Karachi September 26 2022: The Pakistan Stock Exchange is pleased to notify the listing of Privately Placed, Unsecured, Subordinated, Perpetual and Non-Cumulative (AT-1) Term Finance Certificates (TFCs) of PKR 7,000 Million of Bank Al Habib Limited on the Exchange w.e.f. Tuesday, September 27, 2022 pursuant to Chapter 5C of PSX Rule Book, i.e. “Privately Placed Debt Securities’ Listing Regulations”.
Trading in the TFCs will commence from Wednesday, September 28, 2022 through Bond Automated Trading System (BATS) and will be settled through National Clearing Settlement System (NCSS) on T+1 basis.

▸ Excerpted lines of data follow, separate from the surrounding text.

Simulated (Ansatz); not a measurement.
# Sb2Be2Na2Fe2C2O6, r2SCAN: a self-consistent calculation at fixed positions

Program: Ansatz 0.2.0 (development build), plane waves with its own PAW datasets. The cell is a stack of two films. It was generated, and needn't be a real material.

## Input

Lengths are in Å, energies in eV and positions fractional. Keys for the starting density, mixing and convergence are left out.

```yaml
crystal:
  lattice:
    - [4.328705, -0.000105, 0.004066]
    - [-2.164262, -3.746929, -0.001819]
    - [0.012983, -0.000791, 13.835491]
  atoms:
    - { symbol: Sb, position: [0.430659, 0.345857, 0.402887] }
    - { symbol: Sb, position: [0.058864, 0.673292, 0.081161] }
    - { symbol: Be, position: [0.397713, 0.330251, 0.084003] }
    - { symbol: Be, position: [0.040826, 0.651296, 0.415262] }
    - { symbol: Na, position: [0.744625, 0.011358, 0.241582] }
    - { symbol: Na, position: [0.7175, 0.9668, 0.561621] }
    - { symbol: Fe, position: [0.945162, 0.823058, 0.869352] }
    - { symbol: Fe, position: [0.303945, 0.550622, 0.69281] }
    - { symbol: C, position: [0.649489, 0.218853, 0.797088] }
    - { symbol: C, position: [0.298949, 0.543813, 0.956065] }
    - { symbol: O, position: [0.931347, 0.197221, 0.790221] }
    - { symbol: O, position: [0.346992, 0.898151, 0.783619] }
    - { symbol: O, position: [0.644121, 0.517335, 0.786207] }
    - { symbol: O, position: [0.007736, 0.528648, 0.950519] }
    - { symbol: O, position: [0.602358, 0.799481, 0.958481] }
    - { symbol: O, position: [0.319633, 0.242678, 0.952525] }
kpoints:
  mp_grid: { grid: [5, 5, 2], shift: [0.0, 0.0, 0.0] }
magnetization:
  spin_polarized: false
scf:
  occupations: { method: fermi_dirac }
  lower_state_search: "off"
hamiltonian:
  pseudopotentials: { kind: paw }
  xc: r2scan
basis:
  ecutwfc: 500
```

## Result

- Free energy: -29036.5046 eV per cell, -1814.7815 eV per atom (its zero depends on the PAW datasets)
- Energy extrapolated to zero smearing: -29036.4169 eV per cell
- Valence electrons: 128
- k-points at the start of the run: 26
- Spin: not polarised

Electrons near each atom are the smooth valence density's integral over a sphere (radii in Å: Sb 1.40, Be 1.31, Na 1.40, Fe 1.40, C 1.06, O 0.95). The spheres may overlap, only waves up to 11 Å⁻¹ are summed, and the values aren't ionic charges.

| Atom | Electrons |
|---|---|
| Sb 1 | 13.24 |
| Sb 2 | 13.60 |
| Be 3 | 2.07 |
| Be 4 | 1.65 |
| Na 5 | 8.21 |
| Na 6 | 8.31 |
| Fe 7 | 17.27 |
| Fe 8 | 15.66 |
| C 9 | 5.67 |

The TFCs offer a floating coupon rate of 6 months KIBOR plus 165 bps for the period at the end of which the Bank is compliant with Capital Adequacy Ratio, Minimum Capital Requirement and Leverage Ratio. Pak Brunei Investment Company Limited is acting as the Agent to the Issue.
Only Qualified Institutional Buyers (QIBs), as defined in Chapter 5C of the PSX Rule Book, are allowed to trade in the TFCs of the Bank. The Market Lot will be one Certificate of face value of PKR 5,000/- each. The Bank has not appointed a Designated Market Maker for this issue.
The National Clearing Company of Pakistan Limited has assigned the Security Symbol “BAHLTFC9” to the TFCs of the Bank.
The Issue Amount is intended to contribute towards AL Habib’s Additional Tier 1 Capital for Capital Adequacy Ratio (“CAR”) as per guidelines set by SBP. The funds so raised will be utilized in AL Habib’s normal business operations as permitted by its Memorandum & Articles of Association.
PKR 7,000 million, inclusive of a Green Shoe option of PKR 3,000 million, raised by way of private placement with subsequent private placement on Pakistan Stock Exchange Limited.
The Issuer will have full discretion over the amount and timing of profit distribution and waiver of any profit distribution or other payment will not constitute an event of default. Furthermore, upon waiver or cancellation of profit payments, BAHL’s obligation to pay such profit on TFCs shall stand extinguished and the Issuer shall have no obligation to make any further payments in actual or in-kind.
The profit will be paid only from current year’s earnings and will be non-cumulative. Any inability to exercise the non-cumulative feature, will subject the TFCs to mandatory conversion into common shares (subject to the cap specified below) / write-off, at the discretion of SBP.
Bank AL Habib Limited may call the TFCs (either partially or in full), with prior approval of SBP, on any profit payment date on or after five years from the date of issue, subject to not less than 60 days prior notice being given to the investors. The Call Option once announced will not be revocable. As per Clause iv (b) of Annexure 2 of the Circular, the Bank shall not exercise the Call Option unless the called instrument is replaced with capital of same or better quality.
The Instrument will be unsecured and subordinated as to payment of principal and profit to all other claims except common shares.
Payment of profit will be subject to the condition that such payment will not result in breach of the Bank’s MCR or CAR or LR set by SBP from time to time, as per Clause iii (g) of Annexure 2 of the Circular. Any inability to exercise the Lock-in Clause, will subject the TFCs to mandatory conversion into common shares (subject to the cap specified below) / write-off, at the discretion of SBP.
The maximum number of shares to be issued to TFC holders at the Pre-Specified Trigger and / or Point of Non Viability and / or in the case of inability to exercise the noncumulative feature and / or lock-in clause will be equal to the “Outstanding Fair Value of the TFCs” divided by Market value per share of the Bank’s common share on the date of trigger event as declared by SBP, subject to a cap of 118,574,000 (One Hundred Eighteen Million Five Hundred Seventy Four Thousand) shares. Shareholders’ in-principle approval for conversion into common shares was obtained in the Annual General Meeting held in March 2022. Approval of relevant regulatory authorities for conversion into common shares will be obtained in due course.
The instrument will rank junior to all other claims except common shares, but pari passu to other Additional Tier 1 instruments.